I'm no master of the craft, but I've picked up a trick or two by rubbing elbows with those who are, and, after all, whacking two stones together will eventually start a fire if the tinder is dry enough. Ummm...I mean, put enough monkeys on the job and Shakespeare... Gah. This is just a brief Adventure Design 101 noodle on ways to bust up tropes in D&D adventure writing that work.
What do I mean by tropes? Functionally defined, in classic Swords and Horses adventure writing, we expect swords. We expect horses. We expect monsters. Usually, we expect a BBEG or at least the metaphoric equivalent of a distressed damsel (a village to save, a morose but kindly noble to save, someone to save). We don't, for example, expect clowns.
Now I don't mean jesters, with multi-tonged hats, motley, scepters and bells. Early mentions of jesters in the west stretch back to Pliny the Elder and the Hellenistic court of Ptolemy I. In the east a jester is referenced as a member of the Vijayanagara Empire. Jesters are almost a trope of Swords and Horses adventure in themselves.
No. I mean big-shoed, white faced, wig-wearing, red nosed, 10-fit-in-a-car, Bozo the Clown clowns. Or mimes. The Marcel Marceau type. Can you picture that guy in your next D&D adventure, facing off against the Paladin? Most of us would get laughed off the table and back home.

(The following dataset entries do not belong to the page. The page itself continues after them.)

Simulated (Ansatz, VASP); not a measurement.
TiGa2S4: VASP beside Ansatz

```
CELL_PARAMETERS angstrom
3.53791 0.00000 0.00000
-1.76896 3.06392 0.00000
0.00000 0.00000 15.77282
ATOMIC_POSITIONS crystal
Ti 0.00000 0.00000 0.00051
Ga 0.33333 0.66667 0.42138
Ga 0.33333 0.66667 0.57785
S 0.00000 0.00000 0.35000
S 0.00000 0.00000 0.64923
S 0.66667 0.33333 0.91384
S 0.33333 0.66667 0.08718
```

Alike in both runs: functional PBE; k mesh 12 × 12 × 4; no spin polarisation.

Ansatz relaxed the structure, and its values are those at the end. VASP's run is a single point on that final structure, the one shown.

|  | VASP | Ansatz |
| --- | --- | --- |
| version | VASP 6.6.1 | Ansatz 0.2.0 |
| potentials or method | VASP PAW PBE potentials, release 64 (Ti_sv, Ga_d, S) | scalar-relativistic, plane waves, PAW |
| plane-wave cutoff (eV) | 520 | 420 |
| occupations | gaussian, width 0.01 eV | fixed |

Yet Tim Hitchcock and Nick Logue in Paizo's recent Gamemastery module, Carnival of Tears do just that. An entire carnival of clown and circus types. So as writers/designers, how do they get it to work? They use a frame. In fiction, a frame is a way of constructing a story within a story. For example, in The Princess Bride the story of the grandfather teaching his home-from-school-with-a-cold grandson about the joy of reading is the frame story that wraps around the adventures of Wesley and Buttercup.
Hitchcock and Logue (and you'll begin to see who inspires a lot of my own writing as I repeat their names ad nauseum) use the needs of the Fey as a frame wrapped around the players' story of adventuring within the carnival. It's more than a simple justification like "it's a carnival because Fey are wacky...". I see it as a frame because there's an entire other storyline implying why its a carnival. A simple justification would lack sufficient verisimilitude and lead back to getting laughed off the table.
In my own work (warning: shameless plug), I introduce mimes to 0onegames Great City Campaign Setting (developed by Tim Hitchock). Yep. The Marcel Marceau type. I made them powerful monks and gave them an aisan-ish name, "The Monks (or Mimes) of the One Jade". On the cafe strewn, mardi-gras-esque streets of the Great City's Residential Ward they show up and begin to mimic revelers. All is fun at first until the mimic turns mean and starts revealing unpleasant secrets about the mime's victims. These mimes are feared.
Whether you like this or not, none of it is why mimes work in the piece. They work in the piece because of its context. The Great City Campaign Setting chose revolutionary France as one of its historical analogs. So of course a fantasy culture imbued with other hollywood-esque French and French revolutionary elements (open air cafes, a resistance movement, wine bread and cheese, culinary experts, chamber pots, an equivalent to absinthe, rapier wielding poets of the moon), has mimes. They just don't feel out of place.
Sometimes context isn't enough. There's a feature the Mimes of the One Jade share with one of my favorite NPCs from The Great City, a bozo-the-clown clown named Fouche. Fouche is the creation of Greg Oppedisano, and Fouche is a serial killer. A clownish serial killer. By day he desperately tries to entertain a wan, disinterested and sparse populace. At night, he kills them. A performer's ultimate revenge on an indifferent audience!
Fouche, however, is not an intrinsic feature of the party-loving Residential Ward. He's a drift over from the Docks Ward. This NPC works, I think, because of narrative contrast. Clown and Killer. Night and Day. Confused visitor and deadly murderer. Performer and reviler of the audience.
The One Jade mimes have this mirroring, too, only less so. Silent, but they speak your secrets. Wimpy appearance, but deadly martial artists. Still, they rely more on the Residential Ward context for their verisimilitude. Fouche has enough built in contrast to live and work anywhere in the Great City.
In conclusion, here are three techniques I think can help you introduce outre, out of place, trope bashing differences into your adventures without breaking the suspension of disbelief:
- Frame Story
- Context
- Narrative Contrast or Mirroring
EDIT: It occurs to me that a Frame Story is a shortcut technique for creating context through mirroring. Neat.